Preacher to Preacher: A New Interview Series

Jenny WarnerPreaching can be isolating. Week after week, preachers talk to the same group of people, and most of us don't have (or make?) enough time to read or engage outside our regular circles to gain new perspective. We hit the walls of our own busyness, over-exposure to religiosity, lack of imagination, and the questions that rattle around in our own hearts but aren't sure we should name to our congregations. It can be hard to feel the fresh wind from the Spirit.

Just as each writer must find her or his own voice, I believe each preacher must find her or his own way into the call of preaching. However, we don't do it alone. The most healthy preachers know they are always in conversation with their congregation, their local community, the world, the books in their library, those closest to them, their own lives. They know that throughout these conversations, scripture winds its wisdom, prophecy, incongruities, humor, and stories.

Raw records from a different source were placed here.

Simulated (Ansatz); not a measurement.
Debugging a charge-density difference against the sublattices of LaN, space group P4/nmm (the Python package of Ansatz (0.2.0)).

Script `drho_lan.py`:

Another significant conversation is the one we have with other preachers. When we talk to other preachers, we realize we are not alone in our Saturday morning frustrations or Sunday afternoon disappointments. Twitter and Facebook are one of the greatest gifts to preachers these days. I regularly hear my friends expressing their own frustrations and joys with preaching and I remember I am not alone. We learn from each other's processes and move away from competition to community. We share the paradox of being a very human being who is called to preach the Word with an authority that, whether we want it or not, we are given once we step in front of a group of people to preach.

In this spirit of conversation, I am asking five questions of great preachers. I will publish these interviews as part of my column over the next several months. As a relatively new preacher, these are questions that I wonder about when I am listening to a masterful sermon. These questions try to get a bigger picture of how the preacher thinks and works.

The questions:

  1. What has been your journey into preaching?
  2. What is the biggest struggle for new preachers?
  3. How do you preach for transformation and/or movement toward justice?
  4. What is your process of preparation?
  5. What is the future of preaching?

The preachers I am interviewing hold widely different perspectives. The answers I hear remind me how deeply personal and individualized the preaching process is for each preacher and have deepened my respect for each of these people. I hope these interviews answer some of your own questions, spark your imagination, challenge your preaching, and make you fall in love once again with the crazy call to preach.